Most bistros, where burgers are the main menu item, tend to play up the casual nature of eating the ubiquitous fast food with décor that echoes a roadside deli. Not so in Palermo, Italy. Tritalo Arte del Gusto (or Chop It) is a tiny burger joint that has the sublime elegance of a Park Avenue shoe store.
Designed by local firm , the space is long and narrow, but one of its most impressive features is a high ceiling with a motif depicting a pair of cherubs floating around flowers and garlands. The artwork is contained by an ornate frame of gold-hued molding.
To complement the Baroque ceiling, DiDeA went minimal by inserting an all-in-one volume containing an open kitchen, a service and customer countertop, and washrooms. Built from a grid of metallic frames, the volume is designed to optimize and exploit the 38-square-metre cafe, yet not interfere with the vaulted ceilings. The lower part of the interior uses white wooden tiles clad with a French herringbone pattern, while gres tiles are on the floor.

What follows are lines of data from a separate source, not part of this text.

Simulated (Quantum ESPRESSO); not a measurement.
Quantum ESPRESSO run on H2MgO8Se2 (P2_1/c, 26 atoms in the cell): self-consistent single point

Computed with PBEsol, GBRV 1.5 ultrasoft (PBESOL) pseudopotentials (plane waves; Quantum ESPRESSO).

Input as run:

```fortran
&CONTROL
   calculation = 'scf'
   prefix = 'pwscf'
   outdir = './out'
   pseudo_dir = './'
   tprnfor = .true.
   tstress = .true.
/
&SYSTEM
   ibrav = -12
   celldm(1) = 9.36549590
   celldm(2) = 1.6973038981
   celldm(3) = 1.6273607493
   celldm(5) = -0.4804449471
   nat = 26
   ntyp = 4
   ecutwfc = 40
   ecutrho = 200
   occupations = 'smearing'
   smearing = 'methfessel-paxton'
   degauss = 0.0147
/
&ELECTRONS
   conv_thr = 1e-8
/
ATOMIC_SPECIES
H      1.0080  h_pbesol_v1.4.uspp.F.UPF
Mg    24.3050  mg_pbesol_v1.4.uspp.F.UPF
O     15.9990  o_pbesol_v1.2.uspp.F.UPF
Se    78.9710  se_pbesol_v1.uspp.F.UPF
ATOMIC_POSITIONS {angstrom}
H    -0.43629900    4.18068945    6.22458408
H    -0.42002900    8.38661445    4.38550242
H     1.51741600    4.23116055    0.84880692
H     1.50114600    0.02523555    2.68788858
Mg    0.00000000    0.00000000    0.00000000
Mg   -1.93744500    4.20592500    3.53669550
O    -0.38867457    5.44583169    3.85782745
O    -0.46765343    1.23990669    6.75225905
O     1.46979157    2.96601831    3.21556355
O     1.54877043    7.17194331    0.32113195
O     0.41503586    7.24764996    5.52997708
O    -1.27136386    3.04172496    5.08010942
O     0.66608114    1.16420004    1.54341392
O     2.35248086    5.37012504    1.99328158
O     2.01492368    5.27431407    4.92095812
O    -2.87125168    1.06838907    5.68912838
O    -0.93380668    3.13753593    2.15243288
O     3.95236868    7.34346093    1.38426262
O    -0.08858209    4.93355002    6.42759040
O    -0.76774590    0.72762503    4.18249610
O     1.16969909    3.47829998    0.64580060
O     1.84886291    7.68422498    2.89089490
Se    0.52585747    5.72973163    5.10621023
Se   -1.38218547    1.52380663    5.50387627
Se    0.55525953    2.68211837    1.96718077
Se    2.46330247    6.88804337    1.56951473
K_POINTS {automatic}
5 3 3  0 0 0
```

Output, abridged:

Rose gold accents give Tritalo its warmth, with the metallic tone defining its simple geometries and bringing attention to some of the smaller details, like the tubular footsteps at the base of the counter. Spherical chandeliers, even the washrooms’ door handles, use the coppery hue.
Rose gold iron was the leitmotif of the project, says the firm. The soft palette has been trending for the past few years now, but it is still intriguing to see it applied to the most casual of diners. Says DiDeA: “Our goal was to make a place that distinguishes itself from the predominant industrial style of many bistros.”